The following picture might be a little harsh…

…but I’ve spoken to a number of eBusiness executives in luxury retail companies over the last 12 months or so, and by and large they share a similar frustration. For the most part, their senior management remain resolutely defiant in the face of the opportunity that digital brings.

Which is arrogantly short-sighted, when you consider that luxury shoppers are:

  • Young. Shoppers who buy luxury products online in the US are almost ten years younger on average than regular online shoppers. Globally, online luxury shoppers are more likely to be tech-savvy thirty-somethings rather than brandy-swilling boardroom bumblers.
  • Avid social media users. Even in Europe, where in general consumers are less socially engaged than their US or Chinese counterparts, online luxury shoppers are more social on the web. They are more likely to engage in every activity represented on Forrester’s Social Technographics® Ladder than a mainstream web shopper. Sites like Rich Kids of Instagram are tapping into this trend with gratuitous, graphic gusto.
  • Tech savvy. Not only are US luxury shoppers significantly more likely to be tablet users than mainstream web users, but this also translates into higher expectations around retailers’ ability to provide a tablet-optimized experience – be that via the web or a specific tablet app.

Brands like Net-a-Porter and Burberry are riding the digital wave. While some luxury retailers posted less than positive pre-Christmas results, which some say points to a slowdown in the appetite of Chinese consumers for luxury products, this particular pair of British bulldogs go from strength to strength with digital at the heart of their growth strategies. Other luxury brands like Gucci, Louis Vuitton, and Tiffany can clearly see the prize at the end of the digital road but are still at the very beginnings of their multitouchpoint, agile commerce journey.

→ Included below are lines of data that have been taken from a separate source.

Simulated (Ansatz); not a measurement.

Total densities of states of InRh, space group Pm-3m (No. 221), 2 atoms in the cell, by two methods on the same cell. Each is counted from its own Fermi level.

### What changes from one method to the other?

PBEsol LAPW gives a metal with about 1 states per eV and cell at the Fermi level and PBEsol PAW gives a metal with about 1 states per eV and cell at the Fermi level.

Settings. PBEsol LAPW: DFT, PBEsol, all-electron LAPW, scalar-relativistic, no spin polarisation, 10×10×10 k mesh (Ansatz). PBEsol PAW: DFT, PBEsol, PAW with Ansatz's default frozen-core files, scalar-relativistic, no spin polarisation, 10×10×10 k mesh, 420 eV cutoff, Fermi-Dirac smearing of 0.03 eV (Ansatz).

Luxury retailers can’t afford to ignore digital anymore. They can’t treat it as “something someone in the office in the basement does because it’s not really what our customers want.” Luxury shoppers are technology adopters and have high expectations that aren’t being met by many retailers. In A Luxury Retailer’s Guide to Agile Commerce, we take a deeper look at some of the consumer behaviours that are driving this urgent need to transform, along with some of the strategies adopted by the digital leaders in the luxury space.

Hopefully, this will give eBusiness executives in luxury organizations another string to their bows as they try to convince their C-suite that the Internet thing isn’t just going to go away.